The detailed convention schedule is still a work in progress. But the lack of an invitation thus far, first reported by Newsweek yesterday, is a measure of Ms Palin's decline within the party and of the desire of the obsessively controlling Romney campaign to avoid any unwanted surprise in the meticulously choreographed proceedings.

These days, party nominating conventions are little more than free four-day party broadcasts. But the former Alaska Governor is the anti-Romney; headstrong where he is cool, impetuous and off-the-cuff where he is bland and scripted, and ever-prone to gaffes.

She has faded from the headlines since she announced last autumn that she would not run in 2012. Indeed, the mantle of daily celebrity in the Palin household has passed to her 21-year-old daughter Bristol – a single mother, motivational speaker and reality TV star. But Ms Palin still has a diva's power to upstage everyone, not least Mr Romney himself, to whom she has given only tepid endorsement. But excluding her from the festivities carries its own risk. Mr Romney has still failed to galvanise that part of the Republican base that adores Ms Palin but remains distinctly wary of his conservative credentials and might take her absence as a deliberate snub.

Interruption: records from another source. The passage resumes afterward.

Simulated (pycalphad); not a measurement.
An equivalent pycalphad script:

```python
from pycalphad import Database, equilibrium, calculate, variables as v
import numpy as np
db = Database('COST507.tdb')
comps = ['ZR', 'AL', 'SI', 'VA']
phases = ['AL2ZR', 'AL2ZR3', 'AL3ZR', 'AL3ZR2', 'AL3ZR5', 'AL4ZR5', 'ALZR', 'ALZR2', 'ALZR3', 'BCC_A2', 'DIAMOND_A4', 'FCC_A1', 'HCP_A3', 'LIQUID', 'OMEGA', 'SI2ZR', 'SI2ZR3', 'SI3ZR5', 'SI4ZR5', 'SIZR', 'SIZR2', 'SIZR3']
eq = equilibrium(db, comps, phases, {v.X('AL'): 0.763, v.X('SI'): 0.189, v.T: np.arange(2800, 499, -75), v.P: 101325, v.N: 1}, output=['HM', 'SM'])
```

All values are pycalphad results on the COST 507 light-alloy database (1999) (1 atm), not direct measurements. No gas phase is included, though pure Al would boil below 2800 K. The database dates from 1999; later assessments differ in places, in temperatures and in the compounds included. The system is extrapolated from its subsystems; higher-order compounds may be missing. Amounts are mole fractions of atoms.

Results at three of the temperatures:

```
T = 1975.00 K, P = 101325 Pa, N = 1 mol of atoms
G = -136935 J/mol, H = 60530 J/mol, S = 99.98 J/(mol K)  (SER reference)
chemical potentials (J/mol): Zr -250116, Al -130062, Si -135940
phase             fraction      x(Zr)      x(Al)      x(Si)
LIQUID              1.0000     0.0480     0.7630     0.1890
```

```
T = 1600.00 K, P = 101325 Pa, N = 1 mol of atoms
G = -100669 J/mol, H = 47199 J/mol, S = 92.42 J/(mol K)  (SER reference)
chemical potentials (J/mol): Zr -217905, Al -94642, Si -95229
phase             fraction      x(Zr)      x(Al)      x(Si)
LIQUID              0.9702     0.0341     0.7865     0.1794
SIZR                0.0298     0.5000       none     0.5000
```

The lady herself is putting a philosophical face on things. "What can I say?" she told Newsweek from Alaska, before leaving for Michigan to deliver an Obama-bashing speech. "I'm sure I'm not the only one accepting consequences for calling out both sides of the aisle for spending too much money, putting us on the road to bankruptcy and engaging in crony capitalism."

She is also unlikely to be the only scheduling problem for team Romney. Conventions are a time for party unity, and some former rivals such as Ron Paul and Newt Gingrich will be probably accorded their moment in the prime-time sun. But the likes of Herman Cain and Donald Trump are another matter.

And if she doesn't go to Tampa, Ms Palin may console herself in knowing she would not be the only recent such snub. It happened in 2008, when John Edwards, John Kerry's running mate four years earlier who was by then mired in the Rielle Hunter scandal, was barred from the Democrat's convention in Denver.